The Lonely City - Olivia Laing

A book that explores loneliness as an experience in NYC, one of the most densely populated places in the world.  She explores her theme through personal recollections, but also (more interesting) through an examination of the life and works of several NYC artists, from both the 60s and the 90s - Andy Warhol, David Wojnarowicz, Henry Joseph Darger, Klaus Nomi.  Laing spends most of her time on Warhol and Wojnarowicz, who represent two distinct periods in the NYC art scene. 
An interesting read, though perhaps not for the reasons intended.
Some threads:
1)  All of these artists had difficult, traumatic early lives.  There work seems to be an attempt both to express their experience and overcome, or at least cope with, the effects these traumatic experiences had on their lives.  20th century art as coming out of deep trauma, social alienation.  Why now?  Is it because in the 20th C society (at least in the U.S.) has become so narrow, so limited in what it demands to belong?  Is it because, tradition having been devalued, we are left only with our own lives to work with, and the most traumatized is simply the most interesting?

2)  Warhol as an early discoverer of how technology serves both to engage you and yet at the same time create a distancing, a separateness, as part of the medium itself.  Think of how much technology now buffers our engagement with what passes for real.  It both connects and alienates at the same time.
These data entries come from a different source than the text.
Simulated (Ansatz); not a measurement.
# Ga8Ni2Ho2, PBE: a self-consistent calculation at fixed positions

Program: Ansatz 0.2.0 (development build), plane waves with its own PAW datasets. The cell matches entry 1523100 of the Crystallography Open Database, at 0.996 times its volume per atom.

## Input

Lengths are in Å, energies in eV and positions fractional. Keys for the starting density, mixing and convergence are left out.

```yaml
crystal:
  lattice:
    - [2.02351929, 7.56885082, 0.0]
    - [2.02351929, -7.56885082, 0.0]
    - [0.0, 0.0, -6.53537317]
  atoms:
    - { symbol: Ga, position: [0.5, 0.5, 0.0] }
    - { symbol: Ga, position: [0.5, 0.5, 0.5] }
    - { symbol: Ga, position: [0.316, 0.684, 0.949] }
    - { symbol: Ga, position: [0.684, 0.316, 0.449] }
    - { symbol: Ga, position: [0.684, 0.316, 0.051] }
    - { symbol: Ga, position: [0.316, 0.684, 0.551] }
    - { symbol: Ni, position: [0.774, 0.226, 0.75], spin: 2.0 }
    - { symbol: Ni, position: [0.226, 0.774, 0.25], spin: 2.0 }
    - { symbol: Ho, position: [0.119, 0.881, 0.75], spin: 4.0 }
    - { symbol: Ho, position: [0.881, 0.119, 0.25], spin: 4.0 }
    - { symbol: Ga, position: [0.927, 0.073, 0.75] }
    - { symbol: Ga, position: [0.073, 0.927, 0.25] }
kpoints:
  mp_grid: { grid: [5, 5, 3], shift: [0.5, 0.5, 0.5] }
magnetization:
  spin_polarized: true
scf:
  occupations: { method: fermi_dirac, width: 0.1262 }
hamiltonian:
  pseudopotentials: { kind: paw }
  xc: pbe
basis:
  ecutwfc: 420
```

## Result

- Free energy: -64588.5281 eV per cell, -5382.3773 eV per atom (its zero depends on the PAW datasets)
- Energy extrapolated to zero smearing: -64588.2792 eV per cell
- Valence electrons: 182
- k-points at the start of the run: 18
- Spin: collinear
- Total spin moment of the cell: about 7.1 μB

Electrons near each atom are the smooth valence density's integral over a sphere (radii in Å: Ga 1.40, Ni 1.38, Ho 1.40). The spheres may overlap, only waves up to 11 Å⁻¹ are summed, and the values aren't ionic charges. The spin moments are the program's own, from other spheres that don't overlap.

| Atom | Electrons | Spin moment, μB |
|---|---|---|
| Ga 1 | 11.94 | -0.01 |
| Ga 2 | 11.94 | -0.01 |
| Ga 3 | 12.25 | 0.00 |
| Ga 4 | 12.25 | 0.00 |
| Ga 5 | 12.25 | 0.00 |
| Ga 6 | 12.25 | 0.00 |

3)  Through Wojnarowicz, Laing explores the sexual scene in NYC in the 90s, pre-AIDS, the fetish scene but mostly the gay scene.  She spends some time discussing the whole derelict docklands cruising scene.  Interesting that so many of the artists that came out of NYC at that time were gay, or explored the whole fetish idea in their art and concerts staging.  The 60s counterculture brought a kind of revolution to american society - blew up the suburban, nuclear family, work oriented, church on Sunday, Father Knows Best mythology (where did this myth come from?).  The 90s NYC gay art scene also seems to have had some kind of revolutionary effect on american society, but I am not sure how I would characterize that.  Pushing of boundaries?  Perhaps, the marginalized and "different" demanding to be seen, heard and accepted in society?  Through this, a further broadening of the idea of social norms?  If this is so, this revolution has definitely not completed its cycle yet.  In fact, we are in a major push-back stage right now, especially in the US.   Interesting ideas to explore more...

Facing the Hunter - David Adams Richards

Part memoir, part examination of the reality and issues around hunting.  He hits on his usual themes - the reality of a somewhat inarticulate rural underclass, the unreality of the views of urban, politically correct "intellectuals" who are so distanced from this reality - and also the historical reality of Canada until recently.  There are also some wonderful passages about moving through the woods and experiencing wild spaces, and the kinds of skills and awareness you need to be fully there.
As good as any of his fiction, with that same distinct voice, though toned down some.
An important part of his oeuvre.

An Event in Autumn - Henning Mankell

A short Wallander mystery.  One of the last I think.  Good, but for me, not one of his best.

Wednesday 15 August 2018

The Black Book - Ian Rankin

A very early Rebus novel, but already with all the main characters and Rebus ticks.

The Impossible Dead - Ian Rankin

A detective story focused on Detective Fox from Complaints.  More intellectual than the Rebus books, but just as good.  Underlying theme - behind every fortune, and every successful politician lies a crime, or at least a lie.

Before the Frost - Henning Mankell

A Wallander mystery.  Wallander and his daughter Linda both figure as detectives in this book.
A good spin out of a mystery, based on religious cults.

NIghts Below Station Street - David Adams Richards

Richards always looks at what passes as the underside of society - the marginal, the poor, the inarticulate, the forgotten.  Not much happens in the story itself, but the voice the story is told in is everything.  It is third person, but the language is the voice of the marginalized characters that are the heroes of the story - Joe Walsh and his wife.  I recognize the voice as that of some of my older relatives from Quebec, but with an edge that comes from a desperation and chaos that they did not know. 
As usual, the educated and socially pretentious get skewered....

One Step Behind - Henning Mankell

The best Mankell book I have read so far.  A Wallander mystery.  Wonderful use of settings.  Characters intriguing.  Interesting exploration of the psychotic mind.

Wednesday 1 August 2018

Dogs at the Perimeter - Madeleine Thien

This novel is set in Cambodia during the Khmer Rouge period.  A very interior novel, with the main character undergoing almost a form of madness after her experiences during the regime's emptying of Phnom Pen.  It seems this is Thien's theme, regime traumas of the east Asia?  Her writing reminds me of Ondaatje - the same weaving back and forth between a traumatic past and a stable present, and an inability to find a place of peace between the two.

The Master and Margarita - Mikhail Bulgakov

Well-written, clever, but I am surprised this book banned and Bulgakov was never published in  Russia during communist times.  I really don't see any back story or hints of criticism of the regime.  About the only thing you could say is that is in not really a glorification of the working class and the (imaginary) worker society of communist Russia.  Bulgakov seems more in the tradition of Russian short story writers like Gogol.

Un covo di vipere - Andrea Camilleri

Un altro buon mistero nel dialetto siciliano.